On 4 September 2019 the European Court of Justice gave its judgment in case C-71/18 (KPC Herning). This case deals with the question if the transfer of land, which includes a building, and which will be demolished, can be exempt from VAT. Earlier we wrote (see here) about the conclusion of Advocate General BOBEK.
The Odense Municipal Council in Denmark adopted an urban plan for an area in the port. The urban plan stated inter alia that the warehouse located on the property at issue was, as far as possible, to be preserved.
KPC Herning A/S (a Danish project development and construction company) (KPC) made a conditional purchase of the property at issue from the Port of Odense, whereby it was agreed that the transaction was VAT-exempt.
The purchase agreement was conditional on, inter alia, KPC entering into an agreement with a general housing association for the execution of a project to construct a youth housing unit on the property, and the Municipality of Odense adopting a final urban plan authorising the project in question.
KPC agreed with another party to sell the property, including the buildings, with the condition that the seller would convert the existing building into houses.

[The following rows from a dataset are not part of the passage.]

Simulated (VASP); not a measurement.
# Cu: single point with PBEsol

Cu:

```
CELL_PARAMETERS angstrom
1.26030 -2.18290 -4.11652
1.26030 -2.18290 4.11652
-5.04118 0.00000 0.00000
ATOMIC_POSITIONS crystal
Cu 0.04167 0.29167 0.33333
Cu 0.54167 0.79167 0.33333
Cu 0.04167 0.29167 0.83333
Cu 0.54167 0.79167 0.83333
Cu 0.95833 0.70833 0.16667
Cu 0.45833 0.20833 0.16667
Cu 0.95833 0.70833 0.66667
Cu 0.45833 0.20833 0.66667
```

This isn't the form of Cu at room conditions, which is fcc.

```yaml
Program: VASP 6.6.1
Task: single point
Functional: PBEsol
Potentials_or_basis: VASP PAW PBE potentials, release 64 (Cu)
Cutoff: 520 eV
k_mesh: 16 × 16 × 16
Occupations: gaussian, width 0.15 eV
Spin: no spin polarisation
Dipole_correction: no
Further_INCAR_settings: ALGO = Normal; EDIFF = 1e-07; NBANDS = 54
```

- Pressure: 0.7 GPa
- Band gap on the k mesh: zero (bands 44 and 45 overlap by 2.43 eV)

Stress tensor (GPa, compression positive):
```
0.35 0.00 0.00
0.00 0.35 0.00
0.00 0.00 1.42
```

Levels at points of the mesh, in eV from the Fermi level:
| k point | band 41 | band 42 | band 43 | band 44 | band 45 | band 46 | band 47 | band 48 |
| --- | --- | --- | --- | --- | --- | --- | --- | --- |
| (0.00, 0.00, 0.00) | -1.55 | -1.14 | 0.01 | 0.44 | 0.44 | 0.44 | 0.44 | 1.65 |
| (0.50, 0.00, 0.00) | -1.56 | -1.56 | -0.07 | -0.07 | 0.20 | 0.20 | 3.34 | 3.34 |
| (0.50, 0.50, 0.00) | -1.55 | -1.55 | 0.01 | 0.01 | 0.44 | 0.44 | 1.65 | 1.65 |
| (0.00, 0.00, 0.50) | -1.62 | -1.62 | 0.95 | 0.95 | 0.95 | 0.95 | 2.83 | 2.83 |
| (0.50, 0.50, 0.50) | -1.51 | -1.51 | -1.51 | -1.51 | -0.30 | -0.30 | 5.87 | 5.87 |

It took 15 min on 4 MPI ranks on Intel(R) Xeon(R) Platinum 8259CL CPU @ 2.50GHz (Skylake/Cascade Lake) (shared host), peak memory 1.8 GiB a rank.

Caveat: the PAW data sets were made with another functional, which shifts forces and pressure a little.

The purchase made by KPC was considered VAT-exempt, as the transfer related to a property with an existing building on it. The sales contract was treated the same.
At the time of both its sale and its subsequent resale, the warehouse was fully functional and could have been used, for example, for cultural and sporting events. However, the warehouse was not suitable for residential units. It is undisputed that, at the time of the transactions at issue, the Port of Odense, KPC and the contractor had a common understanding that the warehouse, save for part of the eastern gable, was to be demolished in order for the housing unit project to be carried through to completion.
The Danish tax authorities disagreed with KC applying the VAT exemption.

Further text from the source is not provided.